Brubeck’s 18th album for Telarc follows on his 2004 solo release Private Brubeck Remembers, which had a WWII theme concept. When Telarc’s President Bob Woods suggested the Indian Summer title idea to Brubeck, he began to reminisce about his Native American friends when at high school in Northern California. His first date had been with an Indian girl and he was thinking of tunes with that sort of slant. But then his wife Iola (they celebrate their 65th wedding anniversary next month) – in what he terms “a typical husband and wife dispute” – set him straight about the philosophical implications of Wood’s title: the “Indian Summer” referring to this period of his long life in music.

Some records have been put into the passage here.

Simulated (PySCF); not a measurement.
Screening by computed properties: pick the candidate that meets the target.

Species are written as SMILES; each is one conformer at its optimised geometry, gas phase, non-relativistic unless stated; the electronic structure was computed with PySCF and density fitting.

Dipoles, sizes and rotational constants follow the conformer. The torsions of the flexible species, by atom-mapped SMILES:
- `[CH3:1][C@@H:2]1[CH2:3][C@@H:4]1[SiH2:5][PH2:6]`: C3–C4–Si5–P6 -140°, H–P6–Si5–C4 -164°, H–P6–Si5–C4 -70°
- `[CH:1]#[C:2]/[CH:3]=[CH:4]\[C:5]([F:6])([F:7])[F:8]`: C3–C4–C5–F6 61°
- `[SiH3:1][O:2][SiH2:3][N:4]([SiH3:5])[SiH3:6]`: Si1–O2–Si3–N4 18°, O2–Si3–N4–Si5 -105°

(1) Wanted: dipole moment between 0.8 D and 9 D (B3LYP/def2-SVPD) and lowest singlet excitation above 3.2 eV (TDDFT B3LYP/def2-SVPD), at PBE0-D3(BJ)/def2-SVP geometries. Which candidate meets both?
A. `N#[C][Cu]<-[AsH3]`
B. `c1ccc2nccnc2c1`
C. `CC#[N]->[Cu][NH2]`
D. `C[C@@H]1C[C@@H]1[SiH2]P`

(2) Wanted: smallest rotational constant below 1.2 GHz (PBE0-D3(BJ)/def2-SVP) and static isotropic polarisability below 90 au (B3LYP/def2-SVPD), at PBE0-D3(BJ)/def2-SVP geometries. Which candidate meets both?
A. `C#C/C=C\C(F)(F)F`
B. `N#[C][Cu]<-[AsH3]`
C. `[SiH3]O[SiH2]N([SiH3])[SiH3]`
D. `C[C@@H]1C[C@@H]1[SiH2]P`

So what we have in these 16 tracks are some nostalgic classics such as Victor Herbert’s title tune, Kurt Weill’s September Song, Eubie Blake’s Memories of You and Kern’s I’m Alone. In the process of setting Dave straight on the album’s concept, Iola got in not one but three tunes which she had composed together with her husband. Dave has been facing the challenges of doing solo piano albums for many decades now. One of my favorite jazz LPs is an early Fantasy disc titled Dave Brubeck Plays and Plays and Plays. I love the cover art by Arnold Roth, with various famous classical composers looking critically over his shoulder. It provides an interesting contrast to how Dave sounds today, which is less incisive and not quite as hard swinging, but with gorgeously complex harmonic changes and phrasings, and of course much enhanced stereo sonics – originally recorded via the DSD process. Can’t complain about short playing time for this jazz album either.
TrackList: You’ll Never Know, I’m Alone, Autumn in Our Town, So Lonely, I’m Afraid the Masquerade Is Over, I Don’t Stand a Ghost of a Chance With You, Pacific Hall, September Song, Summer Song, Thank You, Georgia On My Mind, Spring Is Here, Sweet Lorraine, Memories of You, This Love of Mine, Indian Summer.